I got a Warning UserWarning: HDBSCAN can only compute 3 clusters. Setting n_clusters to 3...
when I specified param n_clusters=4, using HDBSCAN_flat(). Can I get the max_eom_clusters
before I specify the param?
Actually, max_eom_clusters(max_clusters) is calculated in flat.py line 656-657:
654 # With method 'eom', max clusters are produced for epsilon=0,
655 # as computed by
656 eom_base_clusters = condensed_tree._select_clusters()
657 max_clusters = len(eom_base_clusters)
However, I can't use function _select_clusters() in my class because it is protected.
I think we get a best count of clusters when using HDBSCAN().fit(X), but not a maximum of cluster count. So it's not good to use the best count as max_eom_clusters. Am I right?

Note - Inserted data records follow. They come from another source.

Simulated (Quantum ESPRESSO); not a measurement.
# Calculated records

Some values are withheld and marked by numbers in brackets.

I can extract the max_eom_clusters
value from the UserWarning as blow. But I don't think it's a really good solving.
import numpy as np
import matplotlib.pyplot as plt
from hdbscan.flat import HDBSCAN_flat
import re
# simulate two dimension data
np.random.seed(0)
data = np.random.rand(100, 2)
plt.scatter(x=data[:, 0], y=data[:, 1])
plt.show()
# get max_eom_clusters by excepting UserWarning which was filtered s error
import warnings
warnings.filterwarnings('error', category=UserWarning)
try:
huge_n_clusterer = 999
clusterer = HDBSCAN_flat(X=data, n_clusters=huge_n_clusterer)
except UserWarning as e:
numbers = re.findall("[0-9]+", e.args[0])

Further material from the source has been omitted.